The Bering Sea, on the western coast of Alaska, is home to the Yup’ik peoples. This area has one of the world’s coldest climates, making for very challenging living conditions. Yup’ik men carved and painted masks to occupy them while indoors during the long dark winter months (when temperatures could fall to -48 degrees Fahrenheit).
These masks played important social and ceremonial functions during dances, actively participating in the communal, spiritual life of the Yup’ik. Masked dances celebrated spiritual transformation, but were also intended to herald the coming of springtime or to bring good fortune to an upcoming hunt.
The Yup’ik
The Yup’ik, or Yupik (“Real People”), people come from Alaska (comprised of the Central Yup’ik and the Alutiiq). They are related to other Indigenous groups or First Nations including the Inuit in Canada, the Yuiit or Siberian Yupik (also referred to as Chukchi in Siberia) and Iñupiat in Alaska, who have all been incorrectly lumped together as “Eskimos.”
Prior to contact with foreigners (such as Russians, Europeans, and Euro-Americans), the Yup’ik turned to the ocean for their livelihood. They fished and hunted sea mammals, and often moved with the seasons to follow these sources of food. Many Yup’ik communities still live along the Alaskan coast—and continue to draw on these natural resources.
Making masks
Masking practices formed a vital component of Yup’ik culture. Masks were often made in pairs, and after they were used, the masks were typically discarded or destroyed. Only the most important—often those made and worn by the ritual specialist—might be kept and reused.

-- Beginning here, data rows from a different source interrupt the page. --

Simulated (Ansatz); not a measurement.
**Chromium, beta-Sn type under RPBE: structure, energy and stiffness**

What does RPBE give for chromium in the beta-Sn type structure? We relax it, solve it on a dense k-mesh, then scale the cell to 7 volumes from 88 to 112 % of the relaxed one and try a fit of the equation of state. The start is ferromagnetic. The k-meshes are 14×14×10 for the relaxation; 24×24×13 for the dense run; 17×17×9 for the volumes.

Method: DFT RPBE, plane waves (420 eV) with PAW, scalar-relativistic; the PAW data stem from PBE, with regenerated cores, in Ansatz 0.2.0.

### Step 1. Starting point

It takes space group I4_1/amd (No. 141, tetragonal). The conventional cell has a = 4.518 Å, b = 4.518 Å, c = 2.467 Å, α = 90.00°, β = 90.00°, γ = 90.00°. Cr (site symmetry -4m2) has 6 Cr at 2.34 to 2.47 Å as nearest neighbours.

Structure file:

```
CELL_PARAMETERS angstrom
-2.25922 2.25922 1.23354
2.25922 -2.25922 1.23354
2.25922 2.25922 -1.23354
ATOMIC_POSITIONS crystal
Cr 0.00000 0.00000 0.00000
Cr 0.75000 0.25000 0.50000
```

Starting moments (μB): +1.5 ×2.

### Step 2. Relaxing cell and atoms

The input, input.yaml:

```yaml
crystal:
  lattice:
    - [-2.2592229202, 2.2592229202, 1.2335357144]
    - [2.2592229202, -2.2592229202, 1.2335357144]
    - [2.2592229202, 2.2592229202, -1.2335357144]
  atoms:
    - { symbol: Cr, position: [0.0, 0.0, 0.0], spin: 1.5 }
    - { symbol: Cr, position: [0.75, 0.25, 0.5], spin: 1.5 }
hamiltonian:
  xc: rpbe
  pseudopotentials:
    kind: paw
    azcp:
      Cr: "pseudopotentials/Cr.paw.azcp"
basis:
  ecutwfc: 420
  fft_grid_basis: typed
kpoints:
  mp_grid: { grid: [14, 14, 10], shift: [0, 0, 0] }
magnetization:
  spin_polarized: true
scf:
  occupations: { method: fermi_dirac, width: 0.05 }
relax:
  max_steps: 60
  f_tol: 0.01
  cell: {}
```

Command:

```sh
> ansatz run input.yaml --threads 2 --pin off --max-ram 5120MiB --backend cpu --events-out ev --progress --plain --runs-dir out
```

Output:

Young men learned to carve by observing their family members producing masks. Ritual or spiritual specialists (frequently referred to today as “shamans”) often oversaw the carving of masks, but artists also added their own touches to them. No two masks were identical, and each had its own story.
Many different materials were used to create Yup’ik masks. In a wonderful, animated mask from around 1910 now in the National Museum of the American Indian in New York (left), a Yupik carver used driftwood, baleen, feathers, paint, and cotton twine to create a mask representing a grinning face.
The Metropolitan Museum of Art’s early twentieth-century mask (image at the top of the page) uses fewer materials—wood, paint, and feathers—and it shows Negakfok, or the North Wind (also called “the spirit that likes cold and stormy weather”). Imagine that when someone participated in a ceremony and wore this mask, the dangling wood pieces collided making noise—evoking not only the movement of wind, but also the noise it makes. The white spots may symbolize snowflakes. It calls to mind the experience of an icy wind whipping up snow—evoking the cold winters of western Alaska.
Masking ceremonies
Making masks and participating in performances helped to forge social bonds and to engage with beings in the spirit world. These beings were not only people, but also animals, and elements of the environment, and sometimes even hybrids. Spirits could be embodied by living creatures as well as objects like hunting tools, so it was crucial to respect the environment in which one lived. During ceremonies, masks transformed the individual wearing it into a spirit made manifest in the material world. This element of transformation is evident in the appearance of many masks that combine animal and human elements with others that relate to the environment. Men typically wore these masks during ceremonies, while women might use finger masks to animate their hands. Ritual specialists usually directed dances and selected which males would be masked participants.
Beyond wearing the masks, hand drums were often used during the dances. Ceremonial clothing further animated dances and worked with the masks to transform an individual into a channel for a spirit. Think of these ceremonies as a form of storytelling, with the music and masked dancing as the primary means of conveying a narrative and making contact with the spirits that aided people living in a challenging natural environment. All of these events, including the carving and painting of masks, occurred in the communal men’s house, called a qasgiq.
Changes in Yup’ik traditions
As the Yupik came into contact with Russians, Euro-Americans, and Europeans during the nineteenth century, they began to trade with groups beyond those who lived near by. As a result of increased contact with outsiders in the late nineteenth and early twentieth century however, some Yup’ik lifeways were altered, especially with attempts to Christianize them. One of the major changes that occured was the banning of masked dancing performances.
Masked dances were forbidden when outsiders deemed these rituals an impediment to Christian evangelization. Some masks were confiscated. Other masks entered private collections in the early twentieth century after they were discarded after use.
In the early twentieth century, Surrealist artists and writers collected Yup’ik masks because of their extraordinary appearance and the Surrealist interest in transformation. For instance, Andre Breton, the founder of the Surrealists, was known to have owned masks—finding inspiration in their conceptual nature. Enrico Donati, another surrealist artist, bought a mask in 1945 that recently sold in 2011 for more than two million dollars. Many of these masks were acquired from Julius Carlebach, a dealer in New York City who had sold masks to the Surrealists, and who had himself received many objects from George Gustav Heye whose collection forms the basis for the Museum of the American Indian (located in New York City and Washington, D.C.).